Omar Ashour, a professor of security and strategic studies at the Doha Institute for Graduate Studies, said the reshuffle “reflects a consolidation of power of Sisi and the relative weakening of the regime’s other factions”.

“Egypt is back to the old pattern when the military officer occupying the presidential establishment is more powerful than the military officer heading the army,” he added.

Appointing a minister of defence from the Republican Guards rather than the military establishment is highly unconventional in Egypt.

Replacing Sobhi with Zaki, however, is consistent with Sisi’s policy of excluding powerful generals from the military hierarchy, Mahmoud Gamal, head of the military affairs research unit at the Egyptian Institute for Studies, told MEE.

Gamal said Sobhi had been the 33rd top military official to be sacked by Sisi since July 2013 and was perceived as a potential rival.

Zaki, on the other hand, is “a very close ally of Sisi”. Morsi’s appointment of Zaki as Republican Guards chief was reportedly based on Sisi’s recommendation, Gamal added.
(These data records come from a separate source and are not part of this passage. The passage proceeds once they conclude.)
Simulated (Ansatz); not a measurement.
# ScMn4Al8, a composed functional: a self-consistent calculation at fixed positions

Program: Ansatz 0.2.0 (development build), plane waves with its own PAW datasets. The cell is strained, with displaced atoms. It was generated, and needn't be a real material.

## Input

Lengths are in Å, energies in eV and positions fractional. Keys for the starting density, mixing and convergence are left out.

“Sisi had planned to sack Sobhi since the high-level shakeup of military personnel in October 2017. The promotion of Zaki in January of the same year was likely a preparation for that,” Gamal told MEE.

However, sacking Sobhi in October 2017, along with General Mahmoud Hegazy, the then-head of the armed forces, would have been portrayed as “a massacre of military leaders,” said Gamal.